The Treasure Hunter

A blog by Joanne Yatvin

Non-fiction Is Broader than the State Standards

on April 8, 2016

Today’s post examines the world of non-fiction writing and finds it broader and deeper than the creators of the CCSS.  I’d like to know what readers think.

One of the things that the Common Core Standards propose for student reading is an increase in non-fiction texts throughout the grades. Although I approve of the focus on non-fiction, which has long been ignored in many school curricula, I think it is a mistake to specify certain percentages at different grade levels and focus on a narrow range of appropriate texts for middle and high school students. At those levels everything recommended by the Standards is either a historical document, a piece written by a famous person, or information about a past scientific discovery or a natural event. At the elementary level all the books recommended are also informational but are more varied in their topics and writing styles. Still, they do not include much about the real life experiences young children may have, such as bullying or living in poverty. In my opinion the range of nonfiction at all levels should be much broader than recommended.
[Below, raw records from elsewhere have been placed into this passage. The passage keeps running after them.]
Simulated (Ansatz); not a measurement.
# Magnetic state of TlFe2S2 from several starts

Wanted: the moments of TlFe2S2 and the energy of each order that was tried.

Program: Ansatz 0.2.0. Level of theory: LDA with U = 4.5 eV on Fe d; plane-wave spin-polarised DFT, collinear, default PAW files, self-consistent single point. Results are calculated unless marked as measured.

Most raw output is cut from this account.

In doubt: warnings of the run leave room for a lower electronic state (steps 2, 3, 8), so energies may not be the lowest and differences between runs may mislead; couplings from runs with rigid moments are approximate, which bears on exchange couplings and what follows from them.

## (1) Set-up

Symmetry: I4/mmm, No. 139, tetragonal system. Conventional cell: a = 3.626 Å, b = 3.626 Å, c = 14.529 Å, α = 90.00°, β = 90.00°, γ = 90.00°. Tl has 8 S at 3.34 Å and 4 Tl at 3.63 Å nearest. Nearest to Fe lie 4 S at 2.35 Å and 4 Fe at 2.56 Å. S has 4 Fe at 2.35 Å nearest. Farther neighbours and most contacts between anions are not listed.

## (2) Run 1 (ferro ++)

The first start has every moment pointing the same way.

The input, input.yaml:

In the real world a reader can find a large range of non-fiction documents, some of it giving us valuable information not otherwise available; some intended to persuade us, and some just meant to be entertaining. But since all these types are common reading for educated adults, I see no reason why they should not be offered to young people too. Most important, in my view are newspaper and magazines informational articles and opinion pieces. This type of non-fiction writing opens student’s minds to the places, people and events beyond their experience, and to opinions very different from their own. It also offers content not available in school textbooks: sports news, political cartoons, comics, word puzzles, and descriptions of what life is like in other parts of the world.

Another very important form of non-fiction is instructional material that ranges from food recipes to driving directions and how-to manuals that accompany new pieces of machinery. All of these demand careful reading, and the last one mentioned is often poorly written. Since none of us is free to dismiss any of them as irrelevant, why shouldn’t students learn how to read them early on?

Still another type of significant non-fiction is warnings that vary from street signs to the supplemental messages that come with prescription drugs. Although warnings vary from easy to understand to ambiguous, we all need to become familiar with the range within this genre. It is not too early for young children to be informed about such signs in public places and warning on containers around the house.

I think it is also appropriate to include business letters in the non-fiction category. By middle school it is time for students to think about receiving them and, maybe, writing them. Sometimes these letters are a form of advertising, but other times they tell of opportunities  students may be ready to explore. In that case teenagers may  wish to respond to such letters or to initiate their own. They need a classroom  introduction to the correct formats to use and the necessary information to provide in a business letter so that they can write appropriately when the time comes.

Finally, let me include advertisements in the non-fiction category even though many of them are at least partly fictitious. From the time that children begin to read they are confronted daily by messages advertising alluring products. Although they may not be ready to doubt such assertions as “You will love this toy,”they should learn early that all advertisements exaggerate in some way. That’s what they must do to capture your attention. Besides, it is always fun for kids to write advertisements for the school store or an up-coming school event.

Readers familiar with my work know that I have been a strong critic of the Common Core Standards ever since their inception. But since they are not going away any time soon, I think it is necessary for school administrators and teachers to tighten and stretch their mandates whenever necessary. The needs and capabilities of our students should always come before the edicts of the decision makers who think and live outside the world of young people’s learning and living.







One response to “Non-fiction Is Broader than the State Standards

  1. Don Bellairs says:

    Do you remember how hard it was to get some of your students to read ONE book? To read anything? EVER. Those kids are the reason we have CCSS now. They have been left out==i id HARD to teach kids to read and write. We will see which teachers can motivate kids to read.
    Teachers can still include their favorite pieces of non-fiction literature in their lesson plans. CCSS is not a prison.